Friday, 19 March 2010

As he put the finishing touches on the preparations for the defence of his World Golf Championships – CA Championship title, Tiger Woods gave a telling insight into the workings of one sport’s greatest minds.

With the World Number One’s dominance of golf going into overdrive, it is often wondered what sets him apart from his peers.

It is widely accepted that, technically, the 32 year old is simply the best player on the planet in every department, but it is his mental fortitude that has allowed him to stretch the boundaries of supremacy.

Not even during his hitherto greatest season of 2000, when he won nine out of 26 tournaments including three of the four Major Championships, would anyone have entertained the possibility of a perfect season.

But, now, with four wins out of four under his belt in 2008, the world of golf is beginning to whisper that this could be the year that Tiger wins everything he enters.

With such a long way to go before the end of the year, that notion may seem premature to some and preposterous to others, but there are some observers who believe his 2008 schedule offers a glimmer of hope toward a flawless year.

He is certainly an overwhelming favourite to defend his title at the Doral Golf Resort and Spa to extend the winning sequence to five out of five for the year, and if his mental approach is anything to go by, he will become even harder to beat as the season progresses.

Asked if he has the time to actually enjoy what he is currently achieving  during his pre-tournament press conference in the WGC – CA Championship Media Centre, Woods replied: “Whatever I have done in the last few weeks is inconsequential. It doesn’t count for this week. I have to play well this week in order to win this event.”

There is a somewhat chilling quality to Woods’s words when he is prompted to discuss his thought process. Many players in the past have thrown out similar lines to the media, but when Woods explains his mindset, he says it with an engrossing intent that is, of course, evidenced by his sublime record.

As Tiger looks for his fifth consecutive win of the year, The European Tour’s Graeme McDowell will be looking for his second victory in seven days come Sunday afternoon.

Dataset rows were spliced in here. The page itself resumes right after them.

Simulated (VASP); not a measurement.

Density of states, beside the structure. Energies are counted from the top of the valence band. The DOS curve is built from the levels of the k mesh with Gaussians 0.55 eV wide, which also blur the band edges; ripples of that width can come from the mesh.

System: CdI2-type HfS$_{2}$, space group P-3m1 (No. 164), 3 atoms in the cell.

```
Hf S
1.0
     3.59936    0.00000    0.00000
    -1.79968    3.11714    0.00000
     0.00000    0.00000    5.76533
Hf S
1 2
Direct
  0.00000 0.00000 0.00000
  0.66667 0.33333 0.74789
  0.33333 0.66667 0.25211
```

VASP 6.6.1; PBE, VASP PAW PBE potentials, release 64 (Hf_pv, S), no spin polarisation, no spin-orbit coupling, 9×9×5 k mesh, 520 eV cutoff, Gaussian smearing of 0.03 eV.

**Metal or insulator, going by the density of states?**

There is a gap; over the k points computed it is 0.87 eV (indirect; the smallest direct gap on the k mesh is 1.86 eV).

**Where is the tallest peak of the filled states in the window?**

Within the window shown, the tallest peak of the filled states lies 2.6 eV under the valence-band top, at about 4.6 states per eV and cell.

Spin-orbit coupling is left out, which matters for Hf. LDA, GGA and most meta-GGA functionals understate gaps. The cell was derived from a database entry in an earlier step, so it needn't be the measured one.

The Northern Irishman, who secured the inaugural Ballantine’s Championship after a thrilling play-off with Jeev Milkha Singh in Korea last weekend, arrived in Miami on Tuesday night in buoyant mood, hoping the confidence he soaked up from his victory can see him give Woods a run for his money.

“It would be fantastic to have a chance to go down the stretch with him on Sunday afternoon,” smiled McDowell, who moved to fourth on The European Tour Order of Merit after his win last week.

“That's kind of what we all play the game for really.  We play the game to win tournaments, but nowadays to have a chance to beat Tiger on Sunday afternoon is kind of what we're all trying to do.

“I think every superlative has been used to describe him.  The guy is incredible, isn't he?  He's unbelievable.  But you know, the longer it keeps going, the more he's there to be shot at and I feel I'm playing well enough to sort of give this tournament a run this weekend.  If you finish in front of him this weekend, you're probably pretty near the top of the leaderboard.”